European Data-Center - System Unavailability
Incident Report for IDnow GmbH
Postmortem

POST MORTEM ANALYSIS of Incidents on 2019-11-15

Between 2019-11-15 10:06 UTC+1 and 2019-11-15 11:00 UTC+1 we experienced a full outage of our system.

During the aforementioned time frame the IDnow system was not serving API calls nor video calls.

The root cause analysis showed that within our database cluster the master node failed with a physical hardware failure of a DIMM module. The ECC memory couldn’t correct the failures as multiple bit errors were detected. As this hardware node has been in service for more than 1.5 years without any hardware issue we decided to restart the node to restore service and initiate the process of a master node switch-over. This process will move the master role to another node. Once the switch-over is completed, we will be able to have the DIMM replaced.

We also initiated a process to adjust our current slave nodes into a tree-cascade fashion in order to allow faster switch overs in the future.

We sincerely apology for the incident and that we couldn’t provide the services with the availability we aim for.

Posted Nov 18, 2019 - 15:55 CET

Resolved
We monitored the system closely. The system has been working within normal parameters during the extended monitoring phase.

Impact: During the mentioned time frame our services where not available.

We will finalize our root cause analysis and will post a post mortem regarding this incident within the next days.

Incident start: 2019-11-15 10:00 UTC+1
Incident end: 2019-11-15 11:01 UTC+1
Posted Nov 15, 2019 - 13:28 CET
Monitoring
We restored the services. Our monitoring shows that the system is working again within normal parameters. We are monitoring the system closely. We will provide more information about the incident upon closing this issue.

Incident start: 2019-11-15 10:00 UTC+1
Posted Nov 15, 2019 - 11:06 CET
Identified
We identified the root cause for the service unavailability. We are working on restoring the services.
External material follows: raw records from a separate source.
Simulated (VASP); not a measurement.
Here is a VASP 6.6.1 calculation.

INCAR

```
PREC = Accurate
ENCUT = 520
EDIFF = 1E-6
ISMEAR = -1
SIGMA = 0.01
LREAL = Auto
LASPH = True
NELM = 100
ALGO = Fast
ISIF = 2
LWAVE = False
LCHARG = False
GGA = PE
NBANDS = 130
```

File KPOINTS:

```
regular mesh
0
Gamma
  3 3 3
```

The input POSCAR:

Incident start: 2019-11-15 10:00 UTC+1

We will provide an update within the next hour.
Posted Nov 15, 2019 - 10:56 CET
Investigating
We are currently experiencing a severe service unavailability of our European data-center. We are investigating the issue with highest priority and all available resources.

Incident start: 2019-11-15 10:00 UTC+1

We will provide an update within the next hour.
Posted Nov 15, 2019 - 10:19 CET
This incident affected: Europe - IDnow (Video-Ident, eSigning QES, eSigning AES, Photo-Ident, API, AutoIdent).